Radiation levels around Fukushima reactor fall but fears remain

Posted October. 15, 2012 03:08,   

한국어

The village of Okumamachi in Japan`s Fukushima Prefecture is called a “faceless village.” Workers there cannot afford to remove their protective masks due to high levels of radiation, with areas around the village nearly empty and people hard to find.

Cows who lost their owners occasionally pose a major threat to the nighttime moving of workers at the plant. Korean media staff on Friday entered the nuclear reactor complex, which is off limits for ordinary people.

○ Village turns into ghost town

Reporters visited a village about 20 kilometers east of the plant at 8 a.m. Friday. Once a training facility for the Japanese national soccer team, the site is now a base camp for recovery work following the nuclear disaster in the area.

The volume of radiation at this site is 2μSv (micro sievert) per hour (hereafter all radiation levels are recorded on a per hour basis), fairly high compared with 0.11μSv in Seoul and 0.047μSv in Tokyo. But this is lower than the volume of radiation a person is exposed to from a one-time CAT scan (8,000μSv).
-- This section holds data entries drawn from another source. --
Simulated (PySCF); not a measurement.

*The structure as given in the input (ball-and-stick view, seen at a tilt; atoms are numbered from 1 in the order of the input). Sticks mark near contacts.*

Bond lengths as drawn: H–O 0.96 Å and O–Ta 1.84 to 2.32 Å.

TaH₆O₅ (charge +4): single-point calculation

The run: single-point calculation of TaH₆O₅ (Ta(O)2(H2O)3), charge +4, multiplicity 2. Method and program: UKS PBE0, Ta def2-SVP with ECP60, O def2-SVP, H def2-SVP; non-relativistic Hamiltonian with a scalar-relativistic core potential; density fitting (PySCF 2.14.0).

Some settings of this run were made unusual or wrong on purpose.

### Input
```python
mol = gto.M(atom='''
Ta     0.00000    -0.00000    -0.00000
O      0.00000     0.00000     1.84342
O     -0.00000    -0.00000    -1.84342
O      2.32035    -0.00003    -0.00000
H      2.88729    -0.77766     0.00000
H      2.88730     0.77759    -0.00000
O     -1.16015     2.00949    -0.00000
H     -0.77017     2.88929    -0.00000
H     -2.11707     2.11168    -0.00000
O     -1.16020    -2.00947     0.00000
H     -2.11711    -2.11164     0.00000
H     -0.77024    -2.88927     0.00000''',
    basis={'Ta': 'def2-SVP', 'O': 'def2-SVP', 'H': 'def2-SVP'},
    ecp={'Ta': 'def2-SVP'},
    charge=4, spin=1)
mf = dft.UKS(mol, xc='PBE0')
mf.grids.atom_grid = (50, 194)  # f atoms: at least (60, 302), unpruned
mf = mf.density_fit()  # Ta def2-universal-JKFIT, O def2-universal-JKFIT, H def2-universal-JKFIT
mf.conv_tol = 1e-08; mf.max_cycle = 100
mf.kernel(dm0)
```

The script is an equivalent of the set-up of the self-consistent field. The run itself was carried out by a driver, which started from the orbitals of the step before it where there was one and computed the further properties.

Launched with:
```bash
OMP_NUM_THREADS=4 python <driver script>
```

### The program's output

Forty-five journalists from Korea and foreign media including Reuters wore anti-radiation gear, three layers of gloves, two layers of shoe covers, hoods and masks. They departed for the plant at 9:50 a.m.

Laypeople are allowed to approach up to a radius of 10-20 kilometers from the plant. No sign of people was in sight there, however. Buildings remained unchanged after they collapsed from the massive earthquake last year.

Rice paddies and farm fields had not been cultivated for more than 19 months and showed a wave of yellowish weeds called solidago altissima, a name that sounds unfamiliar. The village has turned into a ghost town.

○ Horrible views within nuclear plant

As the bus loaded with reporters headed toward the sea, nuclear plant Nos. 1 to 4 appeared. Reactor 1, whose roof was covered with an ultra-large tent, looked intact on the surface but the fenced gate for entry and exit was twisted.

A vehicle remained upside down at a site right by Reactor 2. The radiation level surged to 100μSv at this site. An “Off Limits” sign stood between Reactors 1 and 2.

A source with Tokyo Electric Power said, “At this site, the radiation level measured 10 Sv (or 10 million μSv) in August and September last year,” adding, “Since then, it has never been approached and thus the current radiation level is unknown.” Death occurs if a person is exposed to 10 Sv of radiation for one hour.

When the reporters approached Reactor 4, the radiation level surged to 1,000μSv. The power company source said, “This reading stems from radioactive materials that remain buried in the debris of contaminated buildings,” adding, “Readings of radiation levels soar at certain sites according to wind direction.”

Reporters got off the bus at a site where the radiation level measured 95∼200μSv per hour. They were allowed to gather information there for 10 minutes.

The exterior walls of Reactor 4, whose roof was blown away due to a hydrogen explosion, had holes here and there and showed steel skeletons. From late next year, authorities will remove nuclear fuel rods at the water tank storing waste nuclear fuel in the upper part of the building.

Overall work has progressed at a snail’s pace. Nineteen months has passed since the disaster, but the plant site remains chaotic due to building debris. Takashi Takahashi, 55, director of the Fukushima plant, said, “The pace of work is slow because we are conducting the project very cautiously to ensure worker safety. We are considering deploying robots.”

○ Overall risk level declines

The radiation level around the Fukushima reactor reached 400,000 μSv at one point last year, but was just 1,000μSv even right by the plant Friday. This is the same permissible level that ordinary people can be artificially exposed to for one year. If a person is exposed to a radiation level permissible for one year for an hour, his or her health will take a hit but this will not prove fatal.

Jang Sun-heung, a nuclear and quantum engineering professor at the Korea Advanced Institute of Science and Technology and former chairman of the Korea Nuclear Society, said, “Radiation levels have fallen to a level that has no effect on the human body except areas around the Fukushima nuclear plant,” adding, “Tokyo, which is about 200 kilometers from the power plant, can be considered safe. Radiation fears have subsided across Japan overall."

Experts, however, stressed the need to remain vigilant over food safety of food. Kim Moo-hwan, a professor of cutting-edge nuclear engineering at Pohang University of Science and Technology, said, “Certain radioactive materials have a long half life, including cesium, and people should remain on alert for food safety for decades,” adding, “The fear is that a problem could arise when government screening loosens in three to four years.”